This seems coherent with the chan_shutdown_write: error I get if I ctrl-c, since this function is a few frames above in the call stack...
Another data point, I tried this alternative approach:
Host test2
ProxyCommand powershell.exe -noprofile -command "ssh -x -n host echo host >destination; ssh -vvv -W $(cat destination):%p host"
and the behaviour is the same.
I get no output from -vvv in the second invocation, it seems PowerShell never reaches it.
Please try building and using private binaries from this PR. (anmenaga:cleanup_hang_fix branch)
Please try building and using private https://github.com/PowerShell/openssh-portable/pull/763. (anmenaga:cleanup_hang_fix branch)
Thank you for the suggestion ! I tried building from that branch, it did not change the behaviour.
I also tried with different values of environment variable OPENSSH_STDIO_MODE, following https://github.com/PowerShell/openssh-portable/pull/759. It did not change the behaviour either.
Can you try applying the same timeout from https://github.com/PowerShell/openssh-portable/pull/763/files to where this hang is occurring in https://github.com/PowerShell/openssh-portable/blob/b89ee6aa372f03fd10ae13e5af23b44be4456c79/contrib/win32/win32compat/fileio.c#L1089-L1103?
Would need to change INFINITE to 1000 to timeout after a second instead of waiting forever.

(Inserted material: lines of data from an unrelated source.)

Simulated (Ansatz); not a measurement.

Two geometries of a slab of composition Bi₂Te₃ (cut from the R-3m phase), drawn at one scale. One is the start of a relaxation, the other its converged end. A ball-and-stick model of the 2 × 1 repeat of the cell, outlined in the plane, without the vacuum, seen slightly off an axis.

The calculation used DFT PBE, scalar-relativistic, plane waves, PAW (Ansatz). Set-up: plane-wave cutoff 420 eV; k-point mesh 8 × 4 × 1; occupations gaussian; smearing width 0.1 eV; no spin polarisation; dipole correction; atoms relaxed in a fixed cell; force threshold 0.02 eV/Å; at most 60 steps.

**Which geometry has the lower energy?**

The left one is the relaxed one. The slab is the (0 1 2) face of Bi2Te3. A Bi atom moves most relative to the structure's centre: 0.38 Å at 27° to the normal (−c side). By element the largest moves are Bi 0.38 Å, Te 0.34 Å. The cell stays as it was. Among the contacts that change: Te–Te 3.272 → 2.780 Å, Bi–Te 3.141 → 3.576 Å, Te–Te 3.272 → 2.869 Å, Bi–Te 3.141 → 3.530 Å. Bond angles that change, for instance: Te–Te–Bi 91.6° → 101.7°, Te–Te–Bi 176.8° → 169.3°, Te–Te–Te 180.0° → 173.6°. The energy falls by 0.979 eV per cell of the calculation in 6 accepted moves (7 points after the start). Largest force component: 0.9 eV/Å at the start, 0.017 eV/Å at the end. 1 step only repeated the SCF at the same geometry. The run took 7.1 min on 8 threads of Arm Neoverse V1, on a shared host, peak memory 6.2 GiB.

Thank you for the suggestion. I tried this diff:
diff --git a/contrib/win32/win32compat/fileio.c b/contrib/win32/win32compat/fileio.c
index b7e4e6338..032fbd940 100644
--- a/contrib/win32/win32compat/fileio.c
+++ b/contrib/win32/win32compat/fileio.c
@@ -1099,7 +1099,7 @@ fileio_close(struct w32_io* pio)
* scenarios.
*/
while (pio->write_details.pending)
- if (0 != wait_for_any_event(NULL, 0, INFINITE))
+ if (0 != wait_for_any_event(NULL, 0, 1000))
return -1;
CancelIo(WINHANDLE(pio));
but the behaviour is the same.